Real-World Engineering Challenges #3
Circular dependencies in the Roblox outage, being a principal engineer at Amazon, fraud detection utilizing JIRA, and more.
👋 Hi, this is Gergely with a bonus free issue of the Pragmatic Engineer Newsletter. If you’re not a subscriber yet, here are recent issues you missed:
Subscribe to get weekly issues. Many subscribers expense this newsletter to their learning and development budget.👇
Real-world engineering challenges is a bonus column. Each month, I share a handful of interesting engineering or management approaches in-depth, where you can learn something new by reading them, and diving deeper into the concepts they mention.
Four failed attempts to determine why Roblox was down for three days
Roblox was down for 73 hours in October, with 50M users/day unable to access the service. The company has published a long and transparent postmortem. Reading it made me feel like I was on the ground, trying to debug why on earth did the cluster of virtual machines go down?
Roblox uses the HashiStack, which consists of the following components:
Nomad: orchestrating containers, scheduling work, batching jobs. It decides which containers are going to run on which nodes and on which ports they’re accessible and validates container health.
Consul: a service discovery and service mesh solution. It maintains a registry with application endpoints and their health. Consul uses the Raft leader election algorithm to distribute state across the cluster.
Vault: secrets management service, used by most services within Roblox. Roblox also uses Consul as a Key-Value store for Vault.
The outage started by Consul becoming unhealthy. At Roblox, both Nomad and Vault depended on Consul clusters, so those services also went down.
The rest of the incidents describes the various attempts the Roblox team did - from trying to restart the cluster, through restoring it to an earlier, presumably healthy state, and how all of these attempts failed. And in a strange observation, the Consul cluster leader kept being out of sync with the other cluster voters.
Roblox worked together with HashiCorp engineers and discovered two root causes that ended up causing the outage:
A Consul streaming feature resulted in blocking writes when the cluster was under high read or write load.
BoltDB - the persistence library powering the Raft leader election protocol in Consul - had a bug where it did not delete old log entries, causing a performance problem that was only detected at the scale that Roblox had.
One of the biggest learnings I had from the outage is how your telemetry should not depend on your infrastructure. All of Roblox’s telemetry was built in-house and depended on Consul. This means the engineers trying to debug what went wrong were flying blind: which explains why it took almost two days to find the root causes.
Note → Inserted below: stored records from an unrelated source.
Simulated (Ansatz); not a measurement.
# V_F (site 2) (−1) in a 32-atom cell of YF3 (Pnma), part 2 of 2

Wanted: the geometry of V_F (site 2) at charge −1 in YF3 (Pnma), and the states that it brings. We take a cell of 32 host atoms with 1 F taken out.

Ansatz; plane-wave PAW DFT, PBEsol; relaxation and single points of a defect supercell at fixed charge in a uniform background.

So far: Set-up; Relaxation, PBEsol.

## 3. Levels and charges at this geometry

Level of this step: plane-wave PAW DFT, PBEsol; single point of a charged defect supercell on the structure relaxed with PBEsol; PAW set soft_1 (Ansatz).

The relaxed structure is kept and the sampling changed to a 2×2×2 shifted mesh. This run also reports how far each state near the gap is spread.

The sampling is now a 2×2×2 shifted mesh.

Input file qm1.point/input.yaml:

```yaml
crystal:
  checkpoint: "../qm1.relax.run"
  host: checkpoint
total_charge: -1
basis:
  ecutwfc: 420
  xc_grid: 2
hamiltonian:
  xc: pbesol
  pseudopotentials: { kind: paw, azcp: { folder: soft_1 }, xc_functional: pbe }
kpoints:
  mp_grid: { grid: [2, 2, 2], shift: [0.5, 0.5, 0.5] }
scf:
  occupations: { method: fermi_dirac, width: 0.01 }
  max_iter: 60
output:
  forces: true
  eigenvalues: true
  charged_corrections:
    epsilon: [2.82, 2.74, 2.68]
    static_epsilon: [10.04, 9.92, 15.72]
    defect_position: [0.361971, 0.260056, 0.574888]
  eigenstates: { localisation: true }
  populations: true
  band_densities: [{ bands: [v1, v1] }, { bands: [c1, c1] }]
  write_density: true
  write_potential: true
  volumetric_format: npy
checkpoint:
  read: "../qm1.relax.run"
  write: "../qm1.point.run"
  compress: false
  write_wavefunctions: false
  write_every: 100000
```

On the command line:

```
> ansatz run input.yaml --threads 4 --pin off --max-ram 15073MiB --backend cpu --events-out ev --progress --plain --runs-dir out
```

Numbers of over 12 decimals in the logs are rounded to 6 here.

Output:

Update: in an earlier version of the article I incorrectly said Roblox is using Kubernetes. They use Nomad.
Being a Principal Engineer at Amazon
“For the most part, Amazon operates like a chaotic collection of startups with their own agenda, yet it somehow behaves cohesively. PEs are the glue that enables this.”
Carlos Arguelles is currently Senior Staff Engineer at Google, and was a Principal Engineer for six years at Amazon beforehand and shares his learnings and insights.
About 3% of engineers at Amazon are at Principal or above. Most engineers fail their first promotion to Principal - just like Carlos did. In the article, he describes the Principal promotion process, and the differences it has compared to Senior and below ones.
“Principal Engineers have a ridiculous amount of power” - Carlos shares, and compares how Amazon’s philosophy differs from that of Google, Facebook, and Microsoft. Whether it’s possible to tell who is at what level at these companies also varies - I was surprised to learn that at Google, engineers can choose to hide their level.
Carlos writes in detail about the Principal Engineering Community - one that I have heard several people refer to as unique, even among Big Tech. PEs hosted the Principals of Amazon Talks and provided a company-wide Design Review Process that any engineer could utilize. I’m researching more on how Amazon’s PE community works - if you have insights, please hit reply.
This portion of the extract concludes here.